Professor Giorgos Kallis is an environmental scientist working on ecological economics and political ecology at the Catalan Institution for Research and Advanced Studies. The analysis below includes some spoilers for the film ‘Wolf of Wall Street’.
The Wolf of Wall Street may well be the first film to really capture the spirit of late capitalism. “The enigma of capital” as David Harvey called it, has eluded generations of intellectuals. With its relentlessly frenetic tempo, the movie reveals the brutal essence of capital: money in search for more money, faster and faster. Nothing more and nothing less.

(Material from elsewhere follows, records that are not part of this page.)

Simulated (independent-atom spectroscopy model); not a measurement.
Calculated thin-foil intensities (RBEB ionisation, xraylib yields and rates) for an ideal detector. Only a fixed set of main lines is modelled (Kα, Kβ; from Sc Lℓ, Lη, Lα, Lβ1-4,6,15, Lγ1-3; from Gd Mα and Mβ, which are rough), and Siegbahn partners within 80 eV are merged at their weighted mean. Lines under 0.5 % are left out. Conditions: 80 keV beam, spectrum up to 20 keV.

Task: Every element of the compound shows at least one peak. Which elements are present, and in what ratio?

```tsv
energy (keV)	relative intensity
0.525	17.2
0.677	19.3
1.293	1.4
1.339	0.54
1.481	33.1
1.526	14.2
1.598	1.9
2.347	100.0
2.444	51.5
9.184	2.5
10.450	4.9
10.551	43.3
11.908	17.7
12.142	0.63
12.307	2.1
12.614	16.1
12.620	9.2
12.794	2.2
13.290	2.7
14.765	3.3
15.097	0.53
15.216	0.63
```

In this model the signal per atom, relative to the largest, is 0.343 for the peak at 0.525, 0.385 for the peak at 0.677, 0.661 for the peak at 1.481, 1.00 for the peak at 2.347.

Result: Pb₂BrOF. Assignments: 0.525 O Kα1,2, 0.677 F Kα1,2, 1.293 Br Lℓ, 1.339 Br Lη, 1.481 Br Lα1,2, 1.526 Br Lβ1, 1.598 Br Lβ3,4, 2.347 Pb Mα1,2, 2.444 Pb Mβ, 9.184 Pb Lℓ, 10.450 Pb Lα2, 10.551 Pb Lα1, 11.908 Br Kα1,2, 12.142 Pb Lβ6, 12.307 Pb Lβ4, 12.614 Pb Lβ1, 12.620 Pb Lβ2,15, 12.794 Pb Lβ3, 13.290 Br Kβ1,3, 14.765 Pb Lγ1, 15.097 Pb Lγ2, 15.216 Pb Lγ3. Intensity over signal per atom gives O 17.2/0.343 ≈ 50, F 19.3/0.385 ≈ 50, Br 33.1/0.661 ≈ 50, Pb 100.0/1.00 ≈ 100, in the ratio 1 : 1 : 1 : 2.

Capitalism, argue Robert and Edward Skidelsky in “How much is enough?”, is “sense-less”. Jordan Belfort, the Wolf, played by Leonardo DiCaprio, is literally senseless, constantly high on drugs. Belfort embodies capital. Money circulates constantly through his hands. He sells, invests, makes profits, buys cars, helicopters and yachts, he crashes and sinks them, buys new ones, sniffs coke, pays prostitutes, invests again, makes more money, smuggles it out, throws it in the air. And on he goes. There is no sense in all of this, because circulating money is the sense. When the Wolf explains to his loony pack that everyone wants to get rich, one of them recalls an Amish who “just wanted to make furniture”. The Wolf pauses, only for a moment. “What the heck… you don´t want to make money? Who doesn´t want to make money?” he yells to the rest. “You bet we want to make money,” the loonies shout back. And that´s the spirit of capitalism: make money, never stop to ask why. Life is better with money, than without, right? A pagan tribe, Belfort’s possessed partners beat their chests to the rhythm of money on the trading-floor in one memorable scene of the movie.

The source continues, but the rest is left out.